You may have a look at Proposition 4.3.1 in our preprint https://arxiv.org/abs/1411.6354 (see page 47; $l^{c-1}$ denotes the localization of all effective motives by $c$-effective ones, whereas the only objects of "infinitely large weights" are zero ones). It easily yields that conjectures A and B in part II (that are weaker than Huber's assumptions) imply the "triangulated Hodge conjecture".

I am currently revising this text; in the next version a more detailed proof of a more general statement will be given.

P.S. I would certainly be very glad if those who are interested in this question will read my paper. Yet I will try to outline the main idea of the argument here.

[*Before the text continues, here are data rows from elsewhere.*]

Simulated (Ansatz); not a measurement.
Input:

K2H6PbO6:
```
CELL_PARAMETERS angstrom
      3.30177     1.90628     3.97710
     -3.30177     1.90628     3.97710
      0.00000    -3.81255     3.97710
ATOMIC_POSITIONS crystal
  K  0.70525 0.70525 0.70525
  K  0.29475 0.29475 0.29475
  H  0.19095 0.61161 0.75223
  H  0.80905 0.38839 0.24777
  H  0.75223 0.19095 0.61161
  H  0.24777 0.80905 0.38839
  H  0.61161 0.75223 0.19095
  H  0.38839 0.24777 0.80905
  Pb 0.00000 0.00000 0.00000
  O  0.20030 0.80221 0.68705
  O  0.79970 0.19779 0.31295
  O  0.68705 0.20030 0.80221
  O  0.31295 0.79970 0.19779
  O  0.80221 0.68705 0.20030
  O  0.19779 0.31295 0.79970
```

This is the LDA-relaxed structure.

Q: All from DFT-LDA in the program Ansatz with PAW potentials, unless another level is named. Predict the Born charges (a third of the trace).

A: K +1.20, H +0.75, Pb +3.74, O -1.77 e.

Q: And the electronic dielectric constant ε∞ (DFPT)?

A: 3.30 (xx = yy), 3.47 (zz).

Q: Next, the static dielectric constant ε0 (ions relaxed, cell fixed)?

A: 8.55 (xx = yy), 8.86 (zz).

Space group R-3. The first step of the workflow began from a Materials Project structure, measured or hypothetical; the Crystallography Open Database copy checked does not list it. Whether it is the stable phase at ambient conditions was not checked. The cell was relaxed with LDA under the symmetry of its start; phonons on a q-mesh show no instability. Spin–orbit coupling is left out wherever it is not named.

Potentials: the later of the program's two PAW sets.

Firsly, it certainly suffices to verify that an effective geometric Voevodsky motif is $c$-effective (i.e., divisible by the cth power of the Lefschetz motif for some $c>0$) whenever we have the similar condition for its realization (yet one may actually miss this part of the reasoning). The main point is that it suffices to verify the natural analogue of the statement in question for complexes of Chow motives, whereas the localization of Voevodsky motives by $c$-effective ones "corresponds to" killing all morphisms of Chow motives that factor through c-effective ones. This is an easy consequence of the theory of weight structures (in particular, of the properties of weight complexes and localizations); you may also read my "Differential graded motives".